Kay Logan is a multi-disciplinary artist, instrumentalist and sound engineer from Airdrie, now living in Glasgow. Her guitar and bass work in sweaty, thrashing outfits like Herbert Powell and Anxiety are an inverse corollary to the curious tapestries in which Helena Celle, Otherworld and Time Binding Ensemble shape. The preternatural stylistic sensibility Logan exhibits in all of her work isn’t limited to sound, either – she’s a prodigious visual artist with the kind of signature sartorial sensibility that could launch a thousand ships, or lookalikes. 
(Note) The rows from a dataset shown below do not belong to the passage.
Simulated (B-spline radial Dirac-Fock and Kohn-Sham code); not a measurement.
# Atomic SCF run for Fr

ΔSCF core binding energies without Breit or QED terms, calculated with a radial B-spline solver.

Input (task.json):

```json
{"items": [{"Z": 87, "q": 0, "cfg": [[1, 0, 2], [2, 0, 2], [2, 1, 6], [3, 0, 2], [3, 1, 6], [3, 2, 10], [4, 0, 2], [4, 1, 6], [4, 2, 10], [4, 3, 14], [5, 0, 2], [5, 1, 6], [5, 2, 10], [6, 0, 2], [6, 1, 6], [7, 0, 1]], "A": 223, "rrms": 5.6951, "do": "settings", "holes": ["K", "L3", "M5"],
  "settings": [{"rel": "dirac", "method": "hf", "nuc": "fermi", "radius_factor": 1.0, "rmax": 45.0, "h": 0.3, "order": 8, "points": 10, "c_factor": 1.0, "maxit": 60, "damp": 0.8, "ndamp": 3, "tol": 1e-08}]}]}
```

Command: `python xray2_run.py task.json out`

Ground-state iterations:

In 2021 we were lucky enough to bring Kay's alchemic neo-classical project, Time Binding Ensemble, to vinyl for the first time. Nothing New Under the Sun arrives in 24 parts of equal length, the collection cycling through each key of the musical scale before returning to its starting point, like a sundial etching sound from shadows cast throughout a day and night.

Inspired by the crumbling brutalism of St. Peter's Roman Catholic seminary in her native Scotland, Logan employs traditional instruments (french horn, bassoon, clarinet, oboe, violin, viola, and cello) fed through otherworldly machines to imbue them with a heavy-lidded, sacred geometry. An Escherian stairwell of a record.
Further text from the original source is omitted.